As part of the precarious middle class, anonymous digital influencers are driven by financial motivations in their disinformation work. They have previously endured less stable and financially and socially rewarding jobs in the creative and digital industries and see influencer work as giving them more freedom, including when choosing clients. Curiously, we found that there is usually alignment between digital influencers and the political clients they serve—not in terms of ideology or issues but in terms of fan admiration. Some influencers hired by political clients they do not like would subcontract work to a fellow influencer they know who is a “real fan” of that politician.
In our fieldwork, we met several digital influencers who are transgender women who operate approximately six anonymous accounts with diverse “brands” and different gender and sexual identities. We observed “gender code-switching” (David 2015) in how they chose to translate campaign objectives in various ways by using male, female, and gay “voices” in these different fake accounts. We observed how some male accounts often aimed for positive campaigns, given the inspirational nature of their content; female “bikini troll” accounts aim to use overt sexuality to gain followers and distribute deceptive content to them; and gay male accounts use snarky gay humor to poke fun at politicians’ actions for negative campaigning. These influencers maximize monetization opportunities of the different identities they manage by creating gendered performances of political trolling for their clients.
Community-level Fake-Account Operators
At the lowest level of the networked disinformation hierarchy are community-level fake-account operators. These workers are tasked with following what I call “script-based disinformation work,” which is often posting the strategists’ previously designed written and/or visual content (memes) on a predetermined schedule and affirming and amplifying strategists’ and influencers’ key messages through likes and shares. Community-level fake-account operators are tasked with posting a prescribed number of posts or comments on Facebook community groups, news sites, or rival politicians’ pages each day. By actively posting content from generic greetings to political messages within Facebook community groups, they are often responsible for maintaining activity and initiating bandwagon effects that would drive real grassroots supporters to actually come out and visualize their support for politicians.

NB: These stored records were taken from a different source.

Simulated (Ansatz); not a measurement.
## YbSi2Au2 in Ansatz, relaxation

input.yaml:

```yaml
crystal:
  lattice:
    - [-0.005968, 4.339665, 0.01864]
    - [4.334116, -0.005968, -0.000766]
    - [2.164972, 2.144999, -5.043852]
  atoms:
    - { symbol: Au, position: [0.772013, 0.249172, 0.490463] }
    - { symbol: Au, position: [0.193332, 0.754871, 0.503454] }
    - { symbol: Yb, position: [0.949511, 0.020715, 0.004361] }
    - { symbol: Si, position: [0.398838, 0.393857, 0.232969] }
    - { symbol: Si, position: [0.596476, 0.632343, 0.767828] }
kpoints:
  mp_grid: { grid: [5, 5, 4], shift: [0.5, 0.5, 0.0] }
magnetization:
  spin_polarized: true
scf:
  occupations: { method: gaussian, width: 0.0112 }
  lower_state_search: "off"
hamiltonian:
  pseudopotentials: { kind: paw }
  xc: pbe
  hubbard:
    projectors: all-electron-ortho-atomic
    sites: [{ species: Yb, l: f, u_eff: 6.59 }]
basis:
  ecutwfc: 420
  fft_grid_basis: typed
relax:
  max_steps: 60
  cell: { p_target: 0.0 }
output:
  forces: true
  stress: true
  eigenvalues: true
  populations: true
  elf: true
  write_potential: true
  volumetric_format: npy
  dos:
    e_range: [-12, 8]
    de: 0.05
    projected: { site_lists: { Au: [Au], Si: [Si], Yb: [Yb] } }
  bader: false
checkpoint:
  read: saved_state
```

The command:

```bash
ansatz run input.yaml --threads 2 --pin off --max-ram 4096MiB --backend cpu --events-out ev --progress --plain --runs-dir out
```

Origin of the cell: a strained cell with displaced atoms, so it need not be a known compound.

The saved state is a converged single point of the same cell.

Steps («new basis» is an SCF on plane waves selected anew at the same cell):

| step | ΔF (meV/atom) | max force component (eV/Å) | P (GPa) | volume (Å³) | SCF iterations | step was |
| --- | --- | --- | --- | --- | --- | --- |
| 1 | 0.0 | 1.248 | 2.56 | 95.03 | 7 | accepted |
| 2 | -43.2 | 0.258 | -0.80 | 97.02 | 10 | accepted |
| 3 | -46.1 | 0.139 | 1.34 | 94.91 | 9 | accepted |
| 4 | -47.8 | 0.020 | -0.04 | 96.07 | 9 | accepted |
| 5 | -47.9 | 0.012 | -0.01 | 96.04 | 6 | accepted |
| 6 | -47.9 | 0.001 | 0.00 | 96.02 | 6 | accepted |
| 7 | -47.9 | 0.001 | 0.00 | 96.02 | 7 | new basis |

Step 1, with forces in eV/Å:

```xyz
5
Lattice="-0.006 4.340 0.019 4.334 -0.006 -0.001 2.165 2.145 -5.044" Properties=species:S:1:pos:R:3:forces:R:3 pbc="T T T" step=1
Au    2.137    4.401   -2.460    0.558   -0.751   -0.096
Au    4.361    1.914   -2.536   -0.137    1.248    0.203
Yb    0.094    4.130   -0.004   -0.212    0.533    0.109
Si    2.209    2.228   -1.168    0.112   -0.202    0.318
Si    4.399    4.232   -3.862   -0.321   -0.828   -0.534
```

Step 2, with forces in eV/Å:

The fact-account operators usually post positive messages of support for the politician and note their agreement with favorable news articles. At other times, they can initiate quarrels with supporters of rival politicians. They use ad hominem attacks, making fun of other people’s bad grammar, often as a way of shutting down an opponent’s argument. They mention that their ultimate failure as fake-account operators on Facebook is when they are called out as a fake account (“That’s game over! That usually shuts us up.”).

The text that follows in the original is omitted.